1. Palm Beach International Raceway - March 2015
This low is purely a case of bad luck. I had qualified outside row one (2nd), about .200 of a second off pole. We made some changes that would help the car's understeer issues that plagued the handling in slow sweeping corners. Then the skies opened up. It was clear that the day was over once the tech sign started to skate across the paddock on the river that ran across the facilities. This was accompanied by large amounts of lightening and sudden gusts of wind. A typical Florida spring thunderstorm for sure. SCCA Florida Region announced that the one and half hour endurance race was to start at the end of the day on Sunday. That worked fine for me, I stayed the night with a team mate happily knowing that my race would start the next day. All that had to be done was to make sure the driver that rented the car out for the sprint races on Sunday would bring the car home in one piece. Sadly this was not the case. Thus ending the first race weekend of the season and making it to number one on the (thankfully) short list of lows for 2015.
2. Sebring International Raceway - September 2015
Last but not least on the list of lows for 2015 is my somewhat disappointing and perplexing race at Sebring International Raceway. I came into this race weekend ready to capitalize on my recent podium streak spanning across the previous three race weekends (more on that in the highs). The car had just gotten a newer engine to replace the original that was damaged on a test day a few events earlier. So it was up to me to benchmark and take note of the engine in the car. It felt strong, not nearly as strong as the original engine but it was close in power. The only thing that concerned me through out the warm-up and qualifying sessions was that the rear of the car danced quite a bit under braking. Naturally I thought of turning the brake bias towards the front a bit. This didn't solve the problem. We looked at the rear suspension and torqued the wheel and axle nuts around the car. We even checked the wheel bearings and shocks. Nothing was wrong with the car. I could not just feel something was up with the car's balance, but the time sheets showed it as well. I was a second and a half off my times at Sebring from 2014. Something was definitely a miss. I went out for the race, starting third. About five laps in, I started noticing strange movements from the car on the back straight-away between turns 16 and 17 (Sunset Turn). The rear was swaying back and forth, almost like it was starting to crab walk. After a few laps of dealing with the problem, the car started to wash out entering turn 17. I decided it was time to pull the car in. We checked the car in the pits, still nothing. I made the decision to pull the plug and park her for the rest of the race. I didn't need the ever-growing chance of stuffing the car in the tire wall to become a reality. Later that night the team found the problem to be a wallowed-out axle nut. The nut would tighten and torque properly with a torque wrench, but would come loose because of the car's vibrations.

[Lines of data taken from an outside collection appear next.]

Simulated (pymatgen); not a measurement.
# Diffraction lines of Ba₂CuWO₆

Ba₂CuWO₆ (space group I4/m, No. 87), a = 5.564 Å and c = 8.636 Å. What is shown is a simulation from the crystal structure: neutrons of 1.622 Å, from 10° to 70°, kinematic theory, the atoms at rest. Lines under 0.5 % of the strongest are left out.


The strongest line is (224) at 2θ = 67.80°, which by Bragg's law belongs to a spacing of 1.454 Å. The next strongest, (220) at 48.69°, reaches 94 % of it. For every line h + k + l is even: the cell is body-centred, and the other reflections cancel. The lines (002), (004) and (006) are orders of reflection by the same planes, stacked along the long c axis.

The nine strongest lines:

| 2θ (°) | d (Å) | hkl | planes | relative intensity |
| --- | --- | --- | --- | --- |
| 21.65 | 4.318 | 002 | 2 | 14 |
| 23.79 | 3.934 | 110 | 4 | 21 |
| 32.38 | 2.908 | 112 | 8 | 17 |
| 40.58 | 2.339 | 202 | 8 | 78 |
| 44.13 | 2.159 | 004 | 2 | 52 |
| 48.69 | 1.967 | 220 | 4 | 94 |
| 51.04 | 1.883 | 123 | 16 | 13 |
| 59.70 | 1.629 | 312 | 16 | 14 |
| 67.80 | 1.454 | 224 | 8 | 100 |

Now we can move on to the good stuff. The meat and potatoes if you will. The greatest part about the highs of a season is knowing that everything came to a nearly perfect or perfect moment of blissful success for you because YOU worked hard at it. There are a plethora of factors that go into winning or scoring a podium finish in a race. Hard work and dedication are only half parts of the equation. Sometimes luck is more of a deciding factor than anything else, as you can tell from number one in "The Lows" above.
1. Daytona International Speedway - May 2015
Trying to qualify with nearly fifty pounds of air in each tire is a difficult prospect. Although it was quite surprising to me when I qualified 3rd in class and within the top ten overall even with my car's setup being off substantially. Even though I qualified some what well, it wasn't enough to keep traffic from bogging me down at the start. I eventually worked through slower production car traffic and the rest of the field started to spread out. That's when I caught up to Stuart Mullen, who was the class leader. Stuart and I started an epic battle overtaking each other several times during a fifty minute battle that would finally end as I pitted for my five minute pit-stop. As I was starting to turn off onto the Daytona road course pit exit, the new class leader passed me. He had a gap of a second and a half on me but we matched our lap times every other lap. I ended up finishing second place in class and third overall. My first double podium finish of my car racing career!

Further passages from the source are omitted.